News

'Water Carry Me Go' Connects Africa And The Diaspora Through Substantive Fashion

SUPAFRIK enlisted seven talented designers from Africa and the diaspora to create garments using water as their muse.

Curator and designer Chinedu Ukabam backstage with his design, The Offering. Photo by Jalani Morgan.


A collection of beautiful garments at Toronto's Royal Ontario Museum showed us that fashion and art aren’t mutually exclusive.

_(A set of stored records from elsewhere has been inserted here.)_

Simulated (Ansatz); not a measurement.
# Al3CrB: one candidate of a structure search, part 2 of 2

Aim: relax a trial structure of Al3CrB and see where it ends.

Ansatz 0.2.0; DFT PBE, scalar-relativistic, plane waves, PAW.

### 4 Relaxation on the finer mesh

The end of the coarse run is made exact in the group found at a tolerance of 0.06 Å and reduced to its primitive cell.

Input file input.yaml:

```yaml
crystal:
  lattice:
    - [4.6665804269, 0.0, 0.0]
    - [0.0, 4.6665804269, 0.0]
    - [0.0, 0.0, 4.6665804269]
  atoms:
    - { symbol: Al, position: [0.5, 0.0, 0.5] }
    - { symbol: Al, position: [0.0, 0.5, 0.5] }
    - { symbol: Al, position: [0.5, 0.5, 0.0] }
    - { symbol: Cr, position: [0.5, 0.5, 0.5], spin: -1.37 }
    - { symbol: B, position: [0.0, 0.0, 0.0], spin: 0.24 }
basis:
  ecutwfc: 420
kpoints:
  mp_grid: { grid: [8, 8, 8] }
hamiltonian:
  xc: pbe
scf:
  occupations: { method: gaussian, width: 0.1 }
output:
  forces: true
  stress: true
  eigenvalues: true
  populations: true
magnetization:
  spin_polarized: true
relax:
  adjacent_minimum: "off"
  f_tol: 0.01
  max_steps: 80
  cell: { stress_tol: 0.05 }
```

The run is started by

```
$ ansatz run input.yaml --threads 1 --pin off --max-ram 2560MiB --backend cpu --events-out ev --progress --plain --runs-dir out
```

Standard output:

“Water Carry Me Go,” curated by Chinedu Ukabam of SUPAFRIK, is meant to foster a deeper conversation about water. Seven designers hailing from Africa and the diaspora created wearable garments that reflect aspects of their culture, use materials from their environment, or speak to current events such as the migration crisis.

“The history of the African Diaspora in the Western Hemisphere begins from a journey over water,” Ukabam writes. “Hundreds of years ago, millions of enslaved Africans did not survive the forced journey across the Atlantic Ocean to the Americas. Today, many African migrants are meeting the same fate of a watery grave while journeying across the Mediterranean Sea in search of a better life in Europe. Water has been a passage for displaced people around the world.”

According to Ukabam, the designers had the freedom to create their designs without being confined to commercial fashion.

“They have created garments that are a window into the cutting edge of African and Afrodiasporic fashion design while approaching the subject matter of water in ways that are deeply personal,” he says. “Nevertheless, these works cannot be separated from the historical and cultural context of the communities in which the designers are rooted or find themselves inhabiting.”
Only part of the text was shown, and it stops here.